NEW DELHI: PNB Housing Finance is preparing for a Rs 35,000 crore debt raising plan as its fundraising plan from private equity major Carlyle Group-led investors continues to be in limbo. In a regulatory filing on Wednesday, the mortgage lender said that it will seek shareholders’ nod for further fundraising by way of debt issue in its annual general meeting (AGM) scheduled on September 3, 2021.
“Shareholders’ approval is being sought in the 33rd AGM for further fund raising by way of debt issue and the shareholders are being requested to authorise the board of directors to offer, from time to time, the subscription of redeemable, secured/unsecured non-convertible debentures aggregating to Rs 35,000 crore in one or more tranches,” it said in the exchange filing.
The company has been deprived of capital since the Reserve Bank of India (RBI) stopped its principal promoter Punjab National Bank (PNB) from participating in a Rs 1,800-crore fundraise by its housing finance subsidiary. Even PNB Housing Finance’s plan to raise capital of up to Rs 4,000 crore from Carlyle Group, Aditya Puri’s family investment vehicle Salisbury Investments, General Atlantic and Alpha Investments through preferential allotment of shares worth Rs 3,200 crore and Rs 800 crore worth of warrants has hit a deadlock with the Securities Appellate Tribunal (SAT) giving a split verdict in the company’s appeal to the court.
Under the deal announced on May 31, the PNB board had arrived at a price of Rs 390 per share for the purposes of the preferential allotment through a valuation process it had undertaken, which is at a much lower price than its current market value. If the deal goes through, Carlyle Group will eventually become a promoter and PNB’s shareholding will get diluted to a little over 20% and thereby become a smaller partner. Currently, PNB holds a 33% stake in the housing financier.
The other key shareholders include Carlyle (32%), General Atlantic (10%) and Ares SSG (10%).
The proposed stake sale has faced resistance from the Securities and Exchange Board of India after proxy advisory firm Stakeholders Empowerment Services (SES) termed the deal “abusive” to the mortgage lender’s minority shareholders. Sebi, in a letter to PNB Housing, stated that the transaction should be halted until the company undertakes the valuation of shares by an independent valuer.
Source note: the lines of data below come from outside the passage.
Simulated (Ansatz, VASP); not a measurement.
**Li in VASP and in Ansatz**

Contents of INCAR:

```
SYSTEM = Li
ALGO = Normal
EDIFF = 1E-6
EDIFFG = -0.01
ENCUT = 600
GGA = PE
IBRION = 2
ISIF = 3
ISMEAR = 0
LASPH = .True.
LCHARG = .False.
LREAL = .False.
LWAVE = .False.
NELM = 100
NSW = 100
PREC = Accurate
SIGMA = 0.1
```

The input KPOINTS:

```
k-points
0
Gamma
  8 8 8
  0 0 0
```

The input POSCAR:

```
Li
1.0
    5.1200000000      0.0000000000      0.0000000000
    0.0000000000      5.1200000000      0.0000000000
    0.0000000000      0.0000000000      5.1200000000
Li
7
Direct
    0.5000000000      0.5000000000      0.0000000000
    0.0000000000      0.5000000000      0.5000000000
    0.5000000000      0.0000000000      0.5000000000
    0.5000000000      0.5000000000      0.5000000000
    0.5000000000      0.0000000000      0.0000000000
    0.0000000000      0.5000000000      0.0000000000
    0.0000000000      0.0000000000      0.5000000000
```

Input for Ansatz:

Sebi sought to stop the voting at the EGM, saying it was necessary for shareholders to get the correct valuation at which investors led by the Carlyle Group would acquire shares and management control. On June 18, however, PNB Housing challenged the Sebi order. In the absence of a consensus, SAT’s interim order — prohibiting PNB Housing Finance from disclosing the results of shareholder’s vote on the proposed deal — will continue to hold.